Emiratis share ownership in 95% of firms

UAE nationals share ownership in 108,035 companies or 94.9 per cent of the 113,832 registered in Dubai (outside the free zones), according to Dubai Chamber of Commerce and Industry. The total number of companies registered in Dubai exceeds 135,000, including offshore companies and those registered with free zones. However, in terms of sole ownership, Emiratis own only 22.31 per cent, or 25,400 companies.

Indian investors rank second with partnership in 20,038 companies while Iranian and Pakistani businessmen share ownership in 7,634 and 6,532 companies respectively. This is under a complex companies ownership law that restricts foreign shareholding in a company to 49 per cent.

British and American expatriates share stakes in 2,200 and 997 companies respectively while Egyptians and Iraqis share stakes in 1,200 and 1,065 businesses. Bangladeshis rank ninth with shares in 752 companies while Germans own stakes in 546 companies.

Sleeping partner
However, analysts said the numbers might not reflect the actual ownership. Prasant Gulati, secretary general of the Indian Business and Professional Council (IBPC) said: “In such a complex companies law, it would be difficult to gauge the real numbers as most companies under the UAE nationals are actually owned and run by the expatriates. “By any count, the largest investor group is Indians. This does not reflect,” he said.
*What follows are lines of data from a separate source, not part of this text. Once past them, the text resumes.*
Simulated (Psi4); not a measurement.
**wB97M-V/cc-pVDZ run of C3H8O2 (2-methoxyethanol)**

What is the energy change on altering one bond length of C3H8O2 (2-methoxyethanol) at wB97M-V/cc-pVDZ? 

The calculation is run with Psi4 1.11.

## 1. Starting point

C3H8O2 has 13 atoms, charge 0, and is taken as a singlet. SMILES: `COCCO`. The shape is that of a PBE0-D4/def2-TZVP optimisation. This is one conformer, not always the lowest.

However the Dubai Chamber of Commerce and Industry said most companies with more than one shareholder were run by foreigners, with the Emiratis remaining inactive as a “sleeping partner” for an annual fee starting from Dh3,000. The Emiratis relinquished management rights by issuing a power of attorney in favour of the expatriate partner, either designated as managing director, partner or general manager. The partnership was renewed with the fee every year. While the sleeping partner remained responsible for labour approvals, visa and immigration issues, the expatriate partner undertook risks, finances and losses and gains.

Despite these limitations, the number of companies was growing, regardless of the current economic slowdown. “In the first half of the year, 5,098 new members joined Dubai Chamber, which is an 18.9 per cent increase from 4,289 in the same period last year,” said Dubai Chamber of Commerce director general Hamad Bu Amim.

UAE nationals also took an active role in some companies where they shared the risks and profits along with their foreign partners. These companies include Limited Liability Companies (LLCs), Establishments, and Professional Establishments, and did not include those registered with the various free zones in the emirate. Bu Amim said raising the foreign investors’ ceiling could help change the equation. “We expect increasing the share of foreign ownership to improve the appetite of foreign investments to come to UAE markets.

However, we need to keep in mind that higher ownership is not the only element that guarantees more FDI, there are other issues such as investors’ protection, cost of doing business, laws of dispute resolutions, bankruptcy law, etc.,” he said. “We also think that such increase of foreigners’ ownership stake should be restricted to certain sectors that the country would like to grow, or know-how and technology we like to attract, and limited to flow of high capital in hundreds of millions of dirhams.”

Main business
Although the Department of Economic Development (DED) remains the main business licensing authority in Dubai, it remains mandatory for registered companies to join the Dubai Chamber. Foreigners are required to forge a partnership with UAE nationals in order to obtain business licences under various categories. Foreign investors can, however, enjoy 100 per cent ownership in companies registered with free zones.

More than 20,000 companies are registered with about 20 free zones in Dubai, where companies are largely owned by foreigners. Apart from that, there are 10,000 offshore companies licensed by three offshore licensing bodies.
Foreign investment in free zones is growing faster than those outside the free zones. Dubai Airport Freezone (DAFZ) reported 63 per cent growth in sales during the first half of this year, while 875 new companies registered with Ras Al Khaimah Free Trade Zone (RAKFTZ) during the same period.

“Interest in free zones among foreign investors remains high. However, they invest in non-free zone licences only when they are required to do business within the country,” investment adviser Jitendra Gyanchandrani, chairman of JCA business consultancy, told Gulf News.